Tuesday, February 23, 2010
After 18 days of chasing and preventing the illegal Japanese whaling fleet from killing any whales, the Sea Shepherd ship Steve Irwin broke off to return to Hobart, Tasmania. They are scheduled to arrive on March 6th. “We have reached our limit on fuel reserves,” said Captain Paul Watson, “We have no choice but to return. We have just enough fuel to get home.”

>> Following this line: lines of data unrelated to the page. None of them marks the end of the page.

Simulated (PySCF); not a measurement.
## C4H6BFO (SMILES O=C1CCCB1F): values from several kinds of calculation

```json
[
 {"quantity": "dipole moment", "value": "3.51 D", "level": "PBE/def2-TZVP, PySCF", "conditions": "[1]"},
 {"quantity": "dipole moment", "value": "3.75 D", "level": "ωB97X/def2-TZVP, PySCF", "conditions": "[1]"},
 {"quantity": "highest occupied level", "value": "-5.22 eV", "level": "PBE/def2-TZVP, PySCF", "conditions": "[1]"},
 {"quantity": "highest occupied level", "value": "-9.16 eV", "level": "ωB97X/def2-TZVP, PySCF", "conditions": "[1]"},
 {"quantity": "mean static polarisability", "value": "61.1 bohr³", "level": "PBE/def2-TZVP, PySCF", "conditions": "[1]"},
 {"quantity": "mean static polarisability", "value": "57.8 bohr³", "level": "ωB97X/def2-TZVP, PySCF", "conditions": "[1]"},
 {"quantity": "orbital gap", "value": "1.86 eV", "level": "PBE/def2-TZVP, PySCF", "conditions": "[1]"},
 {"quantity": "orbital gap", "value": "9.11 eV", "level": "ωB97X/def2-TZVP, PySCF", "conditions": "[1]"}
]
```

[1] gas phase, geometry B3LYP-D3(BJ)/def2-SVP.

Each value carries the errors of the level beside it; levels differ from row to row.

With the Steve Irwin dropping out of the chase, the Japanese whaling fleet still has a problem. The Sea Shepherd ship Bob Barker has sufficient fuel to continue chasing the whaling fleet for most of the remaining days in the season. The Bob Barker is presently pursuing the Nisshin Maru through ice packs heading into the Cooperation Sea. Sea Shepherd is assuming that the three harpoon vessels of the fleet are waiting to the South for the factory ship to rejoin them. “Each day we prevent the killing of a whale is a victory for us,” said Captain Chuck Swift of the Bob Barker, “My crew are committed to staying down here as long as possible to block their illegal whaling operations. They don’t have much time left and with that time left, they will see the Bob Barker on their tail defending the whales.”
The Institute for Cetacean Research in Japan is reporting that Togo has stripped the Bob Barker of the Togo flag. “If it is true, then it is interesting that Japan has been informed but Sea Shepherd has not. That indicates that Japan put pressure on Togo to remove the flag,” said Captain Paul Watson, “We did expect to lose the flag because Togo is one of Japan’s puppet nations selling their vote to the Japanese at the International Whaling Commission. We registered the ship purposely in Togo for the purpose of exposing the Japanese imperialistic relationship to Togo. We got the flag from Togo the same way that Japan got Togo’s vote.”
The Sea Shepherd Conservation Society had already begun the process of reflagging the Bob Barker in anticipation of Togo removing the flag. “We’ve got the Japanese running around the globe trying to deflag our vessels and spinning tall tails about our “piratical” maneuvers against their fleet of whale poachers,” said Captain Paul Watson, “But the story is getting bigger, and every day we expose the truth about the illegalities of Japan’s whaling operations in the Southern Ocean Whale Sanctuary. Most importantly we are cutting their kill quotas and costing them tens of millions of dollars in profits. Our objective is to bankrupt them and I am confident that we will be able to sink them economically.” Sea Shepherd’s Operation Waltzing Matilda has been our most successful whale defense campaigns yet. Sea Shepherd expects to prevent the killing of more whales this season than on the previous five campaigns.
Captain Peter Bethune continues to be held prisoner on the Japanese vessel Shonan Maru #2 and is being taken back to Japan. He will be the first New Zealand citizen since World War II to be transported as a prisoner from the Southern Ocean to Japan.
The Sea Shepherd Conservation Society opposes any compromise deal that will allow continued whaling in the Southern Ocean. “The only reason the Japanese are getting offers of compromise is because they are a wealthy powerful nation and that gives special dispensation to poachers from Japan,” said Captain Paul Watson, “I can’t see the world compromising with elephant poachers in East Africa or bush meat traders in West Africa. African poachers are jailed or shot. Japanese poachers do whatever they like, wherever they like, whenever they like, and the governments of the world step back for fear of offending Japan. It’s humiliating, cowardly, and pathetic that the signatory nations to conservation treaties and regulations allow the poachers to call the shots.”